## Source code for the experiments in the submission Knowledge Distillation Performs Partial Variance Reduction


The code contains the scripts for training models using regular SGD and knowledge distillation, 
as well as utilities for tracking different statistics to measure the discrepancy between standard KD and 
the distillation gradient introduced in the submission. 

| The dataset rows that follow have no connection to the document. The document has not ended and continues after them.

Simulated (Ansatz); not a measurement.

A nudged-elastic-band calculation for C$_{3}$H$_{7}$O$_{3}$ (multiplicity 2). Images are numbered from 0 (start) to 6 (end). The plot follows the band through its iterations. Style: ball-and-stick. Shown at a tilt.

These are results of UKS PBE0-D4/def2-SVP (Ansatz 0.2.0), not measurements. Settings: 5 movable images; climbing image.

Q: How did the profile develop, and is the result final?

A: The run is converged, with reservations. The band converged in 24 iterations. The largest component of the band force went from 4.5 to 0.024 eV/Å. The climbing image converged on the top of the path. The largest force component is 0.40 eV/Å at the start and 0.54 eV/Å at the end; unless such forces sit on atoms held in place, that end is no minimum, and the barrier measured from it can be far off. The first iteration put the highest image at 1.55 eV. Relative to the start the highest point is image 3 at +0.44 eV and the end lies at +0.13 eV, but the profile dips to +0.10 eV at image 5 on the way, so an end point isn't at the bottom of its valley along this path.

The code is organized as follows:
* ``utils/dataset_utils.py`` contains functions for creating the datasets (MNIST, CIFAR-10), as well as 
for pre-extracting ResNet50 features
* ``utils/checkpoint_utils.py`` functions for loading and saving checkpoints during training
* ``utils/kd_utils.py`` specific functions for training using knowledge distillation (the standard version and 
the one using the distillation gradient introduced in the submission), as well as utilities for tracking various 
statistics related to KD training
* ``utils/train_utils.py`` higher level functions for training and testing the models
* ``train_convex_KD_mnist.py`` the script for training linear MNIST models using various forms of KD
* ``train_modified_kd.py`` the script for training linear CIFAR-10 features using various forms of KD
* ``train_nn_KD_mnist.py`` the script for training a simple NN on MNIST, using various forms of KD

To run and test the code, we provide a few exemplary scripts, which can be run, for example, via the command:
 
 ``bash run_kd_mnist_linear_release.sh ${gpu} ${teacher_path}``